Fast forward to today, and that belief still exists beneath the surface. So when you step into a social situation, your body reacts as if it’s still unsafe to be fully seen. That anxiety is not a sign of a wound, it’s an internal alarm based on an outdated belief that was never yours to begin with.


Everything we often call a wound isn’t something that needs to be fixed. It’s a belief we took on or a connection we made between ourselves and our environment, one that instilled fear in us and, as a result, shaped how we navigate the world. And because these beliefs were originally created to protect our younger selves, when they resurface, we have the choice to release them if they no longer serve us.


So instead of thinking I need to heal, maybe the shift is I need to unlearn. Not fixing, not repairing, just letting go of what isn’t really you.

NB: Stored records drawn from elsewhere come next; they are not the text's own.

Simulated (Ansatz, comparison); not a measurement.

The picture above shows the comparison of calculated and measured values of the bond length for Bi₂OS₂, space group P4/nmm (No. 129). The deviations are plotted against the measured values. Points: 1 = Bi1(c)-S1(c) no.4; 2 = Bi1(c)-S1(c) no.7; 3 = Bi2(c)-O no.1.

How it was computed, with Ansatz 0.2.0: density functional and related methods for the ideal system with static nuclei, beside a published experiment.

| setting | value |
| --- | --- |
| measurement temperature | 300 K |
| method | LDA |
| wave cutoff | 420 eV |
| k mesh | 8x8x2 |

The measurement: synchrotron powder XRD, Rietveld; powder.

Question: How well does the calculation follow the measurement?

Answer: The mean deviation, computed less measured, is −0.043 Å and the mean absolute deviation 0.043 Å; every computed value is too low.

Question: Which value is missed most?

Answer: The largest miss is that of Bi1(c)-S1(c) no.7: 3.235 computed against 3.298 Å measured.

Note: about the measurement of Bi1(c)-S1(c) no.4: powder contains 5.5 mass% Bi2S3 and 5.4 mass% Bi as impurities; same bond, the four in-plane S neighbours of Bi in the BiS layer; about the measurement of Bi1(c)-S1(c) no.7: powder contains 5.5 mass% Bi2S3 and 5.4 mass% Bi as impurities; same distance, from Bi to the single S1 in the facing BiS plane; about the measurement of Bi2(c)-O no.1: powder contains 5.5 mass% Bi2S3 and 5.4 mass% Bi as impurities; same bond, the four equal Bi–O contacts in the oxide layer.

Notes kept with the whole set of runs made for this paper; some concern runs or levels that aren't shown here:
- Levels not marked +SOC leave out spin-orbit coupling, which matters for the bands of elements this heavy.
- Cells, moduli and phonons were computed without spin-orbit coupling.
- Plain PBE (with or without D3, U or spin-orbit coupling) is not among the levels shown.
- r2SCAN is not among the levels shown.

We are already whole and worthy, and we continue to discover deeper layers of this as we get closer to our core - by dropping the shit that was never ours to carry.


Why healing isn’t the answer

Seeing myself as wounded also means seeing someone else as the cause of that wound. It implies blame - they did this to me - which creates disconnection, resentment, and a feeling of powerlessness.


It’s absorbing me of any responsibility, blaming others for what they did to me. It keeps me stuck in a cycle where I’m focused on what was done to me, rather than what I can do for myself.


It centres around the idea of duality: them vs. me, right vs. wrong, good vs. bad. It traps me in a state where I’m waiting for justice, waiting for closure, waiting for something outside of me to change so I can finally feel whole.


But what if I don’t need to heal?


What if I just need to drop what was never mine to carry? Drop all the shit what’s not mine, things that were given or force-fed and I unconsciously accepted for various reasons, since birth. What if, instead of seeing myself as someone who needs to repair damage, I see myself as someone who can release the beliefs, fears and expectations that were placed on me without my awareness?


The ripple effect of empowering our own being

This will empower me rather than blaming others. Instead of standing on opposite sides, pointing fingers, I can choose to understand. I can acknowledge why people act the way they do, why they pass down certain beliefs, why they project their fears onto others.


And I can decide, do I want to carry that with me, or let it go?


This isn’t about ignoring what happened. It’s about shifting my focus from blame to empowerment.


Because beliefs aren’t absolute truths. What’s seen as right in one community is seen as wrong in another. What’s considered normal in one family is completely different in another. But that doesn’t mean the people behind those beliefs are inherently good or bad.


When we separate people from their actions, we free ourselves. We stop carrying their fears, their conditioning, their limitations. We realise that people are not their actions. And we get to choose whether we continue walking alongside them, or whether we take a different path, without needing to hold onto resentment or pain.


Why is this shift in vocabulary so powerful and important?


Words shape reality.

I think that, whether consciously or not, language holds power over us. We subconsciously associate words with certain feelings or states of being, and the way we communicate, think, and speak influences what we believe is possible or not.


When we use the word wound, it implies damage, incompleteness, something broken that needs to be fixed.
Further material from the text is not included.